I just looked him up, and he still promotes her and mods a community based on her political party. His profile seems to rage against the duopoly, so seems he is firmly still in third-party mode.
Maybe, but if that’s true, I think it happens on both sides of the political spectrum. Just as many Democrats engage in that as Republicans.
Also, Lemmy is overwhelmingly left-leaning. So in that case, isn’t Lemmy part of that surge trying to influence the campaign? They were heavily promoting all things Democrat, and heavilly downvoting anything that was third party or republican.
According to your logic, and your numbers, Lemmy is part of that influencing agent. And it seems to be trying to continue to influence things.
And since Lemmy is part of a political influence scenario, then that means you are too. As am I.
I do not think that American Democrats or Republicans are capable of running an operation that is anywhere near this successful. They are, for the most part, corrupt idiots. I’m talking about foreign influence campaigns which are designed to destroy the US by getting Republicans elected, not Republican influence campaigns which are designed to win by getting Republicans elected.
https://www.youtube.com/watch?v=qQ4-ajeeFzY
Fair.
But most of those were him actually replying to comments he received first. So I don’t think that counts.
Also, please give us a count of your daily posts and comments, because I see you way more than I ever saw him.
Actually, no, this isn’t correct. Go to Page 4 of Monk’s post history, and you’ll see that indeed all of those numbers are posts to /c/politics. @[email protected] was correct here; I was checking the wrong month.
Fair enough. But how many of those were posts vs comments?
And if the comments were him replying to people conversing with him, does that count? Because I see a lot of people mad that people post WITHOUT engaging in the comments under the post.
So which is it? Should people reply to people commenting on their posts or no? Because I’m looking at Universal Monks post history on world, and the vast majority were him just replying to people that commented on his replies and his posts. In other words, he was answering people asking him stuff and saying stuff about him.
If no one would have replied to his posts, then his comment history wouldn’t be so large. And since they weren’t ignoring/blocking him, they they were engaging in conversation with him. So does that count as spam or trolling?
I’d argue that he INCREASED community engagement.

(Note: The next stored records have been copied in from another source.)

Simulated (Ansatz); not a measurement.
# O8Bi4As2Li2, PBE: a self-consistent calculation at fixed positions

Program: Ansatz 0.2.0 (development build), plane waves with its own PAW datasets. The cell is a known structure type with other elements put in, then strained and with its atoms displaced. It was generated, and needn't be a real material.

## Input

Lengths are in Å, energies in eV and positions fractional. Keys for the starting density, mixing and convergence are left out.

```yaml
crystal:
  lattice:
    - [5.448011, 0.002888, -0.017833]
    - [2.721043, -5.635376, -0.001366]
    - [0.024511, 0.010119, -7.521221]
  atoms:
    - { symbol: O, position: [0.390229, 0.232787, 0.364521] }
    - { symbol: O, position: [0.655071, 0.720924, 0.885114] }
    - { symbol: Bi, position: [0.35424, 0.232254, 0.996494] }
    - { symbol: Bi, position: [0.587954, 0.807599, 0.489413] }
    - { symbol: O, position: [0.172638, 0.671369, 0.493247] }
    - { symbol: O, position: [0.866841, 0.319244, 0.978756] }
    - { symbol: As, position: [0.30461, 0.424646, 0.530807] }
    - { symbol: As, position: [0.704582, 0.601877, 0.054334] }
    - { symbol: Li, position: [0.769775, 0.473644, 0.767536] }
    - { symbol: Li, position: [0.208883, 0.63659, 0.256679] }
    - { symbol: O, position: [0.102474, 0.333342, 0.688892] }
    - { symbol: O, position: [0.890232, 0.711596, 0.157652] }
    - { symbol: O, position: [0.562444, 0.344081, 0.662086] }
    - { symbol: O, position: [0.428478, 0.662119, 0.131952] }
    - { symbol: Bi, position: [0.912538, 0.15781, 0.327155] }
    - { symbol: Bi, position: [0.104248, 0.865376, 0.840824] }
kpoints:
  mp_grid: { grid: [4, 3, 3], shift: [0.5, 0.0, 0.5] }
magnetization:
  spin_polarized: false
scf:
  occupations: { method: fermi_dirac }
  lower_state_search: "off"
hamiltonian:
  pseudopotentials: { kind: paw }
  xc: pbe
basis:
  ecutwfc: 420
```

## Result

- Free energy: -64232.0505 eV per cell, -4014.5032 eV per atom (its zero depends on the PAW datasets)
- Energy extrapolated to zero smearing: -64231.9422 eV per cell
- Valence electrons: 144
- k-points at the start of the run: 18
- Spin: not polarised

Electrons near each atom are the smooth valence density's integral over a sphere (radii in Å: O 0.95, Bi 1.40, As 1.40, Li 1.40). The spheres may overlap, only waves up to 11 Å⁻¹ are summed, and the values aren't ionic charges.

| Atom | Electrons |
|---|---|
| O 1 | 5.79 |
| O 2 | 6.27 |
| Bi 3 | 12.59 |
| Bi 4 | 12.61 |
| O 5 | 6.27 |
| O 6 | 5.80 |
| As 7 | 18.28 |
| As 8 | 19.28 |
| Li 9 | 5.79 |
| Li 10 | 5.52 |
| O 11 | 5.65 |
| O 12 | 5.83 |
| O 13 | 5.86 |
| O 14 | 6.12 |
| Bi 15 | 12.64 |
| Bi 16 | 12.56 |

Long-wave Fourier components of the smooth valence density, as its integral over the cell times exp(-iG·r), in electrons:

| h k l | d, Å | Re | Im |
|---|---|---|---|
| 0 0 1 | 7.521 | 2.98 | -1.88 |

I just posted the numbers of philipthebucket. Should he be banned? Is he a spammer troll based on the number of comments and posts? over 2,000 comments in 7 months is a shit ton of commenting. I’m not saying he should be, but he would be severely limited under a limited post rule as well.
No, no, you’re misunderstanding: every single number you see in Philip’s comment was 1) a post and 2) in /c/politics. You can go look for yourself as I suggested. For instance, when Philip’s comment says “2024-10-19: 6” that means (and you can go verify using the means I described on desktop) that Monk posted 6 times to /c/politics that day. That excludes comments.
Ahh, ok. But again, I’d say there are other posters who post almost as much and don’t catch the flack that he does.
Not that I am arguing with you, since I think you and I both agree there should be no limit.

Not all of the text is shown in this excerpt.